The Tea Party organization launching a multi-pronged voter suppression effort this election is under investigation by Rep. Elijah Cummings (D-MD) for a possible "criminal conspiracy to deny legitimate voters their constitutional rights."
Cummings sent a letter to True the Vote founder Catherine Engelbrecht warning her that the Ohio branch of the group, in suing to throw thousands of students, trailer park residents, homeless people and African Americans off the voting rolls, may be violating the law:
At some point, an effort to challenge voter registrations by the thousands without any legitimate basis may be evidence of illegal voter suppression. If these efforts are intentional, politically motivated and widespread across multiple states, they could amount to a criminal conspiracy to deny legitimate voters their constitutional rights.
True the Vote released a statement affirming their support for the Ohio voter purge advocates on Monday:
True the Vote stands by the well-intentioned efforts of these citizens and is disgusted by the attempts of some within government and media to warp what should have been a simple, legal process into a calculated partisan charade.
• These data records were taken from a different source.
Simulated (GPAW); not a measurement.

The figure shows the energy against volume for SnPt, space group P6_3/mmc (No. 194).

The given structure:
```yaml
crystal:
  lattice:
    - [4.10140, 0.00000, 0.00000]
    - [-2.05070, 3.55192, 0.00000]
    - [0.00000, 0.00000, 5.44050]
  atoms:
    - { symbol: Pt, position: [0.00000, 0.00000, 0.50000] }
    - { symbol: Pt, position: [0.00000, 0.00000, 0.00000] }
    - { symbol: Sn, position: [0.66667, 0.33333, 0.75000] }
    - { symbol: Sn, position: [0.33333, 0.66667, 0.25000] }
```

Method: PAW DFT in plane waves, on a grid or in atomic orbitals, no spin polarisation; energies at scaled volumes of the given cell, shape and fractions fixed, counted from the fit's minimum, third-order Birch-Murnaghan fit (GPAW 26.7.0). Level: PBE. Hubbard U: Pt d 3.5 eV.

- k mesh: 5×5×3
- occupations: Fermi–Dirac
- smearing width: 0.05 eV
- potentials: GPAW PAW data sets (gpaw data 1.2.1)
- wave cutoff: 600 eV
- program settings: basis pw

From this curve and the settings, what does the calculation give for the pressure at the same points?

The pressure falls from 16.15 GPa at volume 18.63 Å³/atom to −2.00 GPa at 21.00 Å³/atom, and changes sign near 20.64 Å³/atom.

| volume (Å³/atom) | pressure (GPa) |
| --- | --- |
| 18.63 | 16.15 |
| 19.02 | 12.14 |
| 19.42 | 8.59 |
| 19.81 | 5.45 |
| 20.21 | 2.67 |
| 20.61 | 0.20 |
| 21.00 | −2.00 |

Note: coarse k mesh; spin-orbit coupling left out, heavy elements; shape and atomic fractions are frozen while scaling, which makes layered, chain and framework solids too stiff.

The most radical voter suppression efforts — including voter ID laws, voter purges, gerrymandered districts and restrictions on voter registration — have been killed in the courts or delayed til after the election. In many cases, judges concluded that minorities would be disproportionately affected by these efforts. Indeed, an analysis of thefailed voter purge in Texas, True the Vote's home state, found that African American and Latino names were much more likely to be flagged for removal, and African American districts received more letters questioning their eligibility to vote than any other districts.